Taken in Adamstown around 1910, the photo shows John and Kate Collins with eleven of their thirteen children.
Back Row L-R: Jim, Eva, Kate Collihns (mother), Christina and Ned.
Middle Row L-R: Tom, Daisy, Nance, John Collins (father), Jack, Jenny and Eileen.
Front Row: Martin.
It looks like the picture was taken on St. Patrick's Day, as there are several sprigs of shamrock on show.
Born in 1855, John Collins came from Coolamadra in the Wicklow Mountains. His people were farmers and until his arriage he was a member of the Church of Ireland. His wife, Kate, also a Wicklow woman came from Knockinarrigan, near the Glen of Imaal. Her maiden name was Dowling, and her father was a blacksmith.
John and Kate were married in St. Catherine's R.C. Church, Meath Street on 6th February 1883, and over the next twenty years, they had five sons and eight daughters – ten of these were born and baptised in Lucan.
When the photograph was taken, John Collins was the Land Steward at Finnstown House. He'd begun working for the Nash family in the 1880s (in Lucan and Howth) as a caretaker and gamekeeper.
He lived to the ripe old age of 90, dying on 26th December 1945. Kated died at 83, in October 1941. They're buried together in the Old Esker Cemetery, just to the right of the big cross on the main walkway.
Tom, born in 1896, was the father of the late Jack Collins of Sarsfield Park.
Eva, born 1892, was to be one of the many young women widowed during the Great War. Her husband, Thomas Sharpe, was a Private in the East Lancashire Regiment, and was killed in action on the Western Front in October 1917. Eva had married Thomas (a publican's son from Roscrea), in St. Mary's in Octber 1914. She later remarried.
The oldest and youngest of the five Collins brothers were killed in accidents some years after this photograph was taken. The eldest boy, Jack, was killed in a train accident, while the youngest, Martin, was accidentally shot dead in September 1925. Martin, a grocer's assistant, had been out shooting birds near Straffan, along with his employer, Michael Nugent of James's Street. On their way home, they were climbing a railway embankment at a place called Barnrath, when a shotgun accidentally discharged, killing the unfortuante Martin instantly. He was twenty-one.

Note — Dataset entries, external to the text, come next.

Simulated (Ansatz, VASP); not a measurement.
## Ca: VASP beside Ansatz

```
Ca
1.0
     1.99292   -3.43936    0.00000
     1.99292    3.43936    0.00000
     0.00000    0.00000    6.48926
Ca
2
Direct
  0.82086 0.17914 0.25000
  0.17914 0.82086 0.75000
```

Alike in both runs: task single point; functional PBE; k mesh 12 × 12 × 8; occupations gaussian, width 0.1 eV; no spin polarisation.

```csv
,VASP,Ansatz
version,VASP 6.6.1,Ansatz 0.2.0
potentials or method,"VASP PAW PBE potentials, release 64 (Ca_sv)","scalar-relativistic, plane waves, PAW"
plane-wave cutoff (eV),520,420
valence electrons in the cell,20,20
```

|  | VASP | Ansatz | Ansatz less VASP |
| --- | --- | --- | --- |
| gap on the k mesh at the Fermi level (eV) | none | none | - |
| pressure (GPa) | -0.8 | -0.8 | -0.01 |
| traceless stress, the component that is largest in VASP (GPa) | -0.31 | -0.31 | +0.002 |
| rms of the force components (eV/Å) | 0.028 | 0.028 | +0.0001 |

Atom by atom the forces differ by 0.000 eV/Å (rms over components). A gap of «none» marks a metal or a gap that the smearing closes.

The two missing from this photograph are Mollie (better known locally as Nurse Moffett), who was the eldest of the family, and married at the time living in Sandymount, and also Kathleen who married Jim Rafter of the Rafter family of Glenwood at the top of Stanford's Hill.
Thank you so much to Tomás Moffett, grandson of Nurse Moffett (Mollie), who sent us the above photograph and information.
I'm just thinking of all the Lucan families of today who can trace their lineage back to this Collins family. I wouldn't list them, as I'd surely leave somebody out. What a dynasty!